How can the same nine justices both be revered by one side and repulsed by the other on one issue and then the opposite happen on a different issue? When a decision meets with one’s own belief’s – they’re right and examples of how America is superior to every other nation on earth. When a decision doesn't meet with one's own beleif's – they’re a bunch of nincompoops who should be carted off to the nursing home and put out of our collective misery. This is human nature. (SCOTUS must be doing something right if everybody gets pissed at them.)

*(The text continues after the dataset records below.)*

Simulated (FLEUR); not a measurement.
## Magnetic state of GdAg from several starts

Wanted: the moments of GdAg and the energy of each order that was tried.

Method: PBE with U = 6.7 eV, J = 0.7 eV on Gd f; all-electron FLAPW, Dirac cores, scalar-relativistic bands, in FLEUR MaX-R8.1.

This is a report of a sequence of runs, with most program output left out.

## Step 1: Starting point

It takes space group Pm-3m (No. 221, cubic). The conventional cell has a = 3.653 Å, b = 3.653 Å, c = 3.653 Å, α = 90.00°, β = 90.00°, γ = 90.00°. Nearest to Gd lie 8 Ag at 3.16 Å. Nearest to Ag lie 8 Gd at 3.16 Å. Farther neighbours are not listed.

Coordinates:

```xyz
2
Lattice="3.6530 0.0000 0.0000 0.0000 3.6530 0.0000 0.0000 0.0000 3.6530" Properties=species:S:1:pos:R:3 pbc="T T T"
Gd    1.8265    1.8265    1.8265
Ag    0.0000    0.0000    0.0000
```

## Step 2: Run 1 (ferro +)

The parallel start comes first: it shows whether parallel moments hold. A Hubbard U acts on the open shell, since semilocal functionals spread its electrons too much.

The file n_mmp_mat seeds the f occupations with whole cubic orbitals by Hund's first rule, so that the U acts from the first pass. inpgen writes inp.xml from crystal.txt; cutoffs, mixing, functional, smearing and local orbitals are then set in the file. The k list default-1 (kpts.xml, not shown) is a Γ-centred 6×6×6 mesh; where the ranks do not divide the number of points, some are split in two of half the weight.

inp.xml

Gay rights groups, individuals and even the media have begun a game of expectations that the decision that Court will come back with in June 2015 will be one that resolves the Marriage Equality question once and for all – and that means it’ll be legal across the Union. I’d like to think so. But I also think that corporations and unions shouldn’t have equal voices in politic discourse and that one’s religious beliefs shouldn’t permit taking away the rights of another.

Barak Obama won the Presidency in 2008 on a campaign of “Hope.” Many have cited that his inability to be that transformational figure he and his supporters wanted him to be has made him a failed President. Time will tell, it’s too early to write that chapter of history. Hope unfulfilled is the recipe for upset and disappointment. Many are putting an awful lot of hope and expectation into this SCOTUS decision. There’s good reason – the cause is right, the history of decisions lends itself towards that conclusion. But legal arguments on the cases have yet to be made. Let’s not count those chickens before they’re hatched.